Analysis: What's Up With the Title?

Captain Obvious

Let's be honest. Steinbeck didn't get a stroke of creative genius with this one. Elisa's chrysanthemums are at the heart of the story. But to be fair, he could have named the story "Elisa" or "A Visit from a Tinker," so maybe it's worth discussing the title a bit. It'll just take a sec – we promise.

First, there's the obvious. Chrysanthemums are Elisa's flower. Just what they represent to Elisa is of central importance in the story. For more this, check out the "Symbols" section.

Fun Facts! (That may or may not be relevant)

It might also help to know a bit about the flowers themselves. In Greek, the word chrysanthemum means "golden flower." And in the United States, they're often associated with friendliness and cheerfulness, which makes sense if you know what they look like; they're big and bright with tons of petals.

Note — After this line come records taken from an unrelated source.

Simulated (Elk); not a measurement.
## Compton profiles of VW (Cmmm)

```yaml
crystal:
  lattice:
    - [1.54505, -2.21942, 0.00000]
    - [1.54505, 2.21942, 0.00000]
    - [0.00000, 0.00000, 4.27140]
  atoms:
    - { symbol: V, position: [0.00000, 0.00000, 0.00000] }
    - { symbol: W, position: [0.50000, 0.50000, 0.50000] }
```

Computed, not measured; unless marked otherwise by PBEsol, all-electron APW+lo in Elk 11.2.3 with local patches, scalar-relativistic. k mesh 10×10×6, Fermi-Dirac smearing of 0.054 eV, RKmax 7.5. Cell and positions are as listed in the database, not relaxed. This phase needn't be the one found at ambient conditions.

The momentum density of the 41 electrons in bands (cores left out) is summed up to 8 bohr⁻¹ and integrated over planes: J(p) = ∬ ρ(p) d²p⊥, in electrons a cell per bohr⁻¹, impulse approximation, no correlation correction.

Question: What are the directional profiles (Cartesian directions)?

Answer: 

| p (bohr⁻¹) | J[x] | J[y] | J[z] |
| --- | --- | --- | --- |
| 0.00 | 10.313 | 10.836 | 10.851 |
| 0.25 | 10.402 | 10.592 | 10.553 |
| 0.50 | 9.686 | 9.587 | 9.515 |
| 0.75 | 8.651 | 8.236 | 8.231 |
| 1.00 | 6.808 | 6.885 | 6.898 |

But what does this mean in terms of the story? The chrysanthemums are friendly in the sense that they provide a way for the tinker to connect with Elisa. They act as an icebreaker for the pair. Of course, he's only interested in her business, but she's so thrilled by his interest that she immediately turns friendly, welcoming, even flirty. Perhaps it's best to think of the chrysanthemums as the objects around which all of the events in the story revolve – they are an opportunity for things to happen, an occasion for more meaningful events.